And, as companies such as Adobe Systems, Getty Images and Google have taken up occupancy in the low-slung office complex along the Lake Washington Ship Canal, Fremont is also clearly where people go to work.
Fremont’s residential community is growing, too, with many new condos, town houses and apartments going up in recent years, replacing older single-family houses.
More new housing developments are on the way — a 138-unit project on Stone Way North near North 36th Street and a 172-unit complex nearby on Woodland Park Avenue North.
In the meantime, existing residents mix with the work-hard, play-hard crowds which, on any given night, are out partaking of the neighborhood’s lively entertainments.

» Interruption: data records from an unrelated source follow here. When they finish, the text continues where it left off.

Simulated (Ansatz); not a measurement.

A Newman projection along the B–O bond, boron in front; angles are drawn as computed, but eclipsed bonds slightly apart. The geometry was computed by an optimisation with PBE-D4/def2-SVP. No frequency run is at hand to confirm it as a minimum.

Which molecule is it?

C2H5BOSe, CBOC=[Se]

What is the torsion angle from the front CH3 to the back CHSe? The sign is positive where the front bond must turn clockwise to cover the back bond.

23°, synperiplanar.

From taking in a live performance to imbibing locally brewed beer (Fremont Brewing) or spirits (Fremont Mischief Distillery) or gorging on locally roasted organic chocolate (Theo Chocolate), there’s no shortage of options in Fremont.
“I really appreciate the walkability,” says Karen Woodburn, 29, who moved to Fremont from Wallingford about three years ago.
A student at Bastyr, after class on Fridays she heads to Fremont’s Thrive Healing Massage for a rubdown and then meets her husband for a cocktail at Quoin. Sometimes they follow up with a game of Super Mario Brothers at the Add-a-Ball underground arcade across the street.
Josh Woodburn, a 31-year-old bioengineering graduate student at the University of Washington, likes that after a night out in the bustling lower Fremont area, the couple can wander up the hill to their one-bedroom duplex, which they rent for the under-market rate of $815 a month in upper Fremont.
“The weekends can be randy,” Woodburn said. “Especially in the summer, it gets crazy.”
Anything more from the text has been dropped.